CrackedRuby logo

CrackedRuby

Set and SortedSet

Complete guide to Ruby's Set and SortedSet classes for managing collections of unique elements.

Standard Library Data Structures
4.1.1

Overview

Ruby provides two classes for managing collections of unique elements: Set and SortedSet. Both classes ensure that each element appears exactly once in the collection, but they differ in their internal organization and performance characteristics.

Set stores elements in an unordered fashion using a hash-based implementation, providing O(1) average-case performance for insertion, deletion, and membership testing. SortedSet maintains elements in sorted order using a red-black tree structure, resulting in O(log n) performance for these operations but guaranteeing ordered iteration.

require 'set'

# Basic Set usage
numbers = Set.new([1, 2, 3, 2, 1])
numbers.to_a  # => [1, 2, 3]

# Basic SortedSet usage  
sorted_numbers = SortedSet.new([3, 1, 2, 1])
sorted_numbers.to_a  # => [1, 2, 3]

Both classes inherit from Enumerable, providing access to methods like map, select, and reject. They implement set theory operations including union, intersection, and difference through operators like +, &, and -.

The primary difference lies in ordering guarantees: Set makes no promises about element order during iteration, while SortedSet always iterates in sorted order according to the natural comparison of elements or a custom comparison block.

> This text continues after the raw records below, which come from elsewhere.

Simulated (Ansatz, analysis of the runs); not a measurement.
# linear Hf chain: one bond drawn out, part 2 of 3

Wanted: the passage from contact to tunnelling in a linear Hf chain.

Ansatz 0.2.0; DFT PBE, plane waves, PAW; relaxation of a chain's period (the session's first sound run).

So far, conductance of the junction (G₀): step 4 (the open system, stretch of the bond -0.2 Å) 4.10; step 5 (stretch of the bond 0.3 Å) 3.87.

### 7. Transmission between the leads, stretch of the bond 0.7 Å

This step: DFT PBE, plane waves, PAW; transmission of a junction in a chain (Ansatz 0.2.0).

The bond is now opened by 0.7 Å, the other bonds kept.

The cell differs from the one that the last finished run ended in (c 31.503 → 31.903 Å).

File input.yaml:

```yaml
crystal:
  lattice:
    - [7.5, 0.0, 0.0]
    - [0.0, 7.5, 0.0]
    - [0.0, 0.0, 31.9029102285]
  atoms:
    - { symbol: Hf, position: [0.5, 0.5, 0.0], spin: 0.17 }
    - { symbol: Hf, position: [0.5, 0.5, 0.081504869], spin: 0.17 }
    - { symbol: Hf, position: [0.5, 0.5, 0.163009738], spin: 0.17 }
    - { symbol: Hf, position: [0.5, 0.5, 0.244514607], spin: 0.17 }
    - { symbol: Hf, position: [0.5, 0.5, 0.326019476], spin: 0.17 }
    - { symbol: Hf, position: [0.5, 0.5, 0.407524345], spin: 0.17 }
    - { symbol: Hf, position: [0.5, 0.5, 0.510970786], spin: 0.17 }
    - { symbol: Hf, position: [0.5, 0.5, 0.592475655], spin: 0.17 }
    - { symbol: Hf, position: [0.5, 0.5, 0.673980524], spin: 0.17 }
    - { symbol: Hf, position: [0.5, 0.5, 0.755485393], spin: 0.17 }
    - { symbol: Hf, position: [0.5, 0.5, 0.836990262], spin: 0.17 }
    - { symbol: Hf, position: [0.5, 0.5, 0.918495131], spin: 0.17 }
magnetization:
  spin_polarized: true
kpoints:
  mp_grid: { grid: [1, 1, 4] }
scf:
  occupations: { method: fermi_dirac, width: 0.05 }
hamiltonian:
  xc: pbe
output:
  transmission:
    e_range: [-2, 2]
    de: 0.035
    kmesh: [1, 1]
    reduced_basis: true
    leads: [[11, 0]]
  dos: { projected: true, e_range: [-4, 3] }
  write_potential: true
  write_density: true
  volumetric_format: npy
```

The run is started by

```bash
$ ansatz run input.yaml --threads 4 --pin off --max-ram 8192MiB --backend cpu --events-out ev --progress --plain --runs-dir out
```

# Set iteration order is undefined
Set.new([3, 1, 2]).each { |n| print n }  # Could output: 132, 213, etc.

# SortedSet iteration order is always sorted
SortedSet.new([3, 1, 2]).each { |n| print n }  # Always outputs: 123

Both classes require elements to implement appropriate comparison methods. For Set, elements must implement hash and eql?. For SortedSet, elements must implement the spaceship operator <=> for ordering comparisons.

Basic Usage

Creating sets requires loading the set library, as these classes are not part of Ruby's core classes. The most common initialization patterns involve passing an enumerable object to the constructor or using class methods.

require 'set'

# Creating empty sets
empty_set = Set.new
empty_sorted = SortedSet.new

# Creating from arrays
names = Set.new(['Alice', 'Bob', 'Charlie', 'Alice'])
names.size  # => 3

# Creating from other enumerables
range_set = Set.new(1..5)
range_set.to_a  # => [1, 2, 3, 4, 5]

# Using Set[] class method
colors = Set['red', 'green', 'blue']

Adding and removing elements uses familiar methods that mirror array operations. The key difference is that duplicate additions have no effect, and the methods return the set itself for chaining.

fruits = Set.new
fruits.add('apple')
fruits << 'banana'  # Alias for add
fruits.add('apple')  # No effect, already present
fruits.size  # => 2

# Chaining operations
fruits.add('cherry').add('date').delete('banana')
fruits.to_a  # => ['apple', 'cherry', 'date']

# Bulk operations
fruits.merge(['elderberry', 'fig', 'apple'])
fruits.subtract(['date', 'grape'])  # No error if 'grape' absent

Set theory operations form the core of set functionality. Ruby implements these through intuitive operators and method names that correspond to mathematical notation.

set1 = Set[1, 2, 3, 4]
set2 = Set[3, 4, 5, 6]

# Union (combines all elements)
union = set1 | set2      # => Set[1, 2, 3, 4, 5, 6]
union = set1.union(set2) # Same result

# Intersection (common elements only)
intersection = set1 & set2              # => Set[3, 4]  
intersection = set1.intersection(set2)  # Same result

# Difference (elements in first but not second)
difference = set1 - set2           # => Set[1, 2]
difference = set1.difference(set2) # Same result

# Symmetric difference (elements in either but not both)
symmetric = set1 ^ set2  # => Set[1, 2, 5, 6]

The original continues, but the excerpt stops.